A former Citigroup Inc. vice president, accused by U.S. prosecutor of “the ultimate inside job,” was charged with embezzling more than $19 million from the bank.
Gary Foster, 35, was arrested June 26 at New York’s John F. Kennedy International Airport after returning from Bangkok and charged with bank fraud, U.S. Attorney Loretta Lynch in Brooklyn, New York, said yesterday in a statement. Foster, who worked in the bank’s treasury finance department, is accused of transferring money from various Citigroup accounts and ultimately to his own account at JPMorgan Chase & Co.
“The defendant allegedly used his knowledge of bank operations to commit the ultimate inside job,” Lynch said.
Foster faces a maximum sentence of 30 years in prison if convicted of bank fraud, according to the statement. He lives in Englewood Cliffs, New Jersey, the government said.
“These are obviously serious charges and we will undertake a serious investigation to defend our client,” Isabelle A. Kirshner, one of Foster’s lawyers, said in a phone interview.
Foster was released yesterday on an $800,000 bond secured by his parents’ house in Teaneck, New Jersey. His mother works as a teller for Bank of America Corp., Kirshner told U.S. Magistrate Judge Ramon E. Reyes Jr. during the court appearance.
Foster was vacationing in Bangkok and returned when he learned the government was investigating him, Kirshner said after the hearing.
From last July to December, Foster, who worked for Citigroup in the Long Island City section of Queens, New York, caused about $900,000 to be moved from its interest-expense account and about $14.4 million from its debt-adjustment account to the bank’s cash account, according to prosecutors.
Then, in eight transfers, his actions led to the money being wired from the cash account into his personal account, prosecutors said. During the alleged fraud, which spanned from May 2009 to the end of 2010, Foster wired out of Citigroup a total of $19.2 million, according to the criminal complaint.
Foster caused a fraudulent contract or deal number to be put in the reference line of the wire-transfer instructions to make it appear the transfers supported an existing contract, the complaint charged.
Citigroup’s treasury finance department funds loans and other business transactions within the bank and Foster supervised the department’s derivatives unit, according to the criminal complaint.
Foster joined Citigroup in 1999 and left voluntarily in January, according to a person familiar with his employment.
A recent internal audit of the department turned up the wire transfers to Foster’s personal account, prosecutors alleged.

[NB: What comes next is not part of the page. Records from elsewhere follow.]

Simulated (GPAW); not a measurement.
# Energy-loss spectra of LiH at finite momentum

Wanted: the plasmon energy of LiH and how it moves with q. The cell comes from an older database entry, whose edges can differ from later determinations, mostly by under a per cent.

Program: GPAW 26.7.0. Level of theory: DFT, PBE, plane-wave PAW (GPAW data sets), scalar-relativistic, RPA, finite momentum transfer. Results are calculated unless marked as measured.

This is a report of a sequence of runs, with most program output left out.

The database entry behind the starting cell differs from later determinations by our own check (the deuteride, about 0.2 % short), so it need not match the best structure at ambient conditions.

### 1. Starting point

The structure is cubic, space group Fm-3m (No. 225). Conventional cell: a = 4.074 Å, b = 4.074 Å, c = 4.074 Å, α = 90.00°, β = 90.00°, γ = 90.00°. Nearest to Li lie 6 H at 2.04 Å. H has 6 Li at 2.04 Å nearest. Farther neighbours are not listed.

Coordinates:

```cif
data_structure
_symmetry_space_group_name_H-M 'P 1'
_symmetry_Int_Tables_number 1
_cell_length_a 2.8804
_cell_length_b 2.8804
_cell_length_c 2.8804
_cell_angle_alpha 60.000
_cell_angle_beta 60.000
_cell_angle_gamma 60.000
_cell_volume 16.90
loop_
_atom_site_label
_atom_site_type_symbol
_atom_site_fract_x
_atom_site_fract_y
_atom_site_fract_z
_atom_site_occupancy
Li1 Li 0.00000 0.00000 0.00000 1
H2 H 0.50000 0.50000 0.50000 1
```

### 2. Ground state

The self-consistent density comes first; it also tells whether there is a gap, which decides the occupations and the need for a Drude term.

“We are outraged by the actions of this former employee,” Shannon Bell, a spokeswoman for New York-based Citigroup, said in an e-mail. “Citi informed law enforcement immediately upon discovery of the suspicious transactions and we are cooperating fully to ensure Mr. Foster is prosecuted to the full extent of the law.”
The case is U.S. v. Foster, 11-mj-00645, U.S. District Court, Eastern District of New York (Brooklyn).